Any reader interested in exploring the origins of the Russian Cossacks, can consult dozens of online sources about their history, and the role they played in defending The Romanovs from the reign of Catherine the Great (1762) to the final days of Nicholas II who was overthrown by the Bolshevik Revolution of 1917. The Romanov rulers of Russia were ardent antisemites, and extensive historical evidence does exist to support the fact that Cossacks, in tandem with The Russian Orthodox Church, were the enforcers of The Russian State’s antisemitic policies. From the mid 1800s to February 1919, Russian Orthodox Priests leading columns of the Cossack Cavalry organized and executed bloody massacres of Jews, and extended the venomous hatred of the Jew from Russia to Ukraine to Poland.
The most horrific pogrom following the Bolshevik Revolution of 1917 happened on Feb.15, 1919 in the Ukrainian city of Proskurov. Over a period of three days, in an unprecedented orgy of cruelty, Cossacks massacred 1500 Jewish residents of the city. Of course, the bloody events of Proskurov were not the final chapter of the wave of antisemitism that swept Russia for three centuries. After a brief respite, World War II created a new opportunity for the Cossacks to unleash a long list of bloody reprisals against minorities under the Nazi occupation of Eastern Europe, including Jews.
To understand the role of The Russian Cossacks during WWII, we need to revisit key events that shaped and coloured the close cooperation between the Nazi Army and the Cossacks. It all started with the invasion of The Soviet Union on June 22, 1941. Within the first six months, following the launch of “Operation Barbarossa” The Nazi Army Captured four million soldiers fighting under the banner of The Soviet Red Army. Many minorities who had suffered tremendously under the Stalinist purges of the 1930s welcomed the presence of the Nazi Army on Soviet territories, and decided to take advantage of the German military might to topple by force the Stalinist regime of the Soviet Union.
One of the first ethnic minorities to desert the Red Army and join the Nazi invaders, 60 days after the launch of Operation Barbarossa, were the Cossacks. Major Ivan Nikitich Kononov of the 436th Infantry Division defected to the Nazi Army with fully equipped 70,000 Cossacks on August 3,1941. By 1942 Cossack desertion and surrender to the Nazi Army reached a total of 120,000 Cossack soldiers.

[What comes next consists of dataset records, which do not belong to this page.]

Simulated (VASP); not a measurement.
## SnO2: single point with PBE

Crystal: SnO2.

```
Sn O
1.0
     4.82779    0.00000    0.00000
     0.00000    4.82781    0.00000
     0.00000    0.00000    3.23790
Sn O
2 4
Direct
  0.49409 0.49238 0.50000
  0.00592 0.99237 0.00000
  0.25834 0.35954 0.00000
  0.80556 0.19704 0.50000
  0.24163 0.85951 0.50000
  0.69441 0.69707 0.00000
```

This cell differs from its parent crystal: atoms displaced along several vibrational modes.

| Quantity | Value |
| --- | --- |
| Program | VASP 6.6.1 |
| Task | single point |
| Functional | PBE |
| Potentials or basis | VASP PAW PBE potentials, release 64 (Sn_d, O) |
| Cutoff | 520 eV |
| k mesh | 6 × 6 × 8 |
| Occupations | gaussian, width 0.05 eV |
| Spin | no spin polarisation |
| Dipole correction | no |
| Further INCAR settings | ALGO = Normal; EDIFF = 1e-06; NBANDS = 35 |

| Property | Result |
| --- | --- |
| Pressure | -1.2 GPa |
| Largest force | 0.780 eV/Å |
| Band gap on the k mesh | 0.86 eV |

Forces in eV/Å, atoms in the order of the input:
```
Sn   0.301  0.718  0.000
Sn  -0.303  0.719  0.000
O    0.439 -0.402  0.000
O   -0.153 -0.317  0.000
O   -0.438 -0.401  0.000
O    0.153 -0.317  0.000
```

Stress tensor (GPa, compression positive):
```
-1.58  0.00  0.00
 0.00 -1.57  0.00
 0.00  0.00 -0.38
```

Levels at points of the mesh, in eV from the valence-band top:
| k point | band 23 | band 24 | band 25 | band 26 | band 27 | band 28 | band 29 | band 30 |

Cossack soldiers switched uniforms, and under the leadership of German Lt. Gen. Helmuth Von Pannwitz scored great successes on the multiple theatres of military operations of The Eastern Front.
Cossack units played a vital role in Operation Driving Hunt, Ball Lightning, and Autumn Storm. In the Autumn of 1943, Cossacks were deployed to Croatia and Bosnia. From July 1944 to the final days of The Reich, Cossacks fought the Communist partisans in Northern Italy.
Cossack units performed with flying colours in Yugoslavia where Tito and more than 250,000 Communist partisans were seriously harassing the Nazi Army. Heinrich Himmler, head of the “Waffen SS” was so impressed by the legendary reputation the mounted Cossacks managed to build, that he decided to recruit and integrate thousands of Cossack warriors into The SS. In August 1944 Himmler announced the birth of the new SS XV Cossack Cavalry Corps.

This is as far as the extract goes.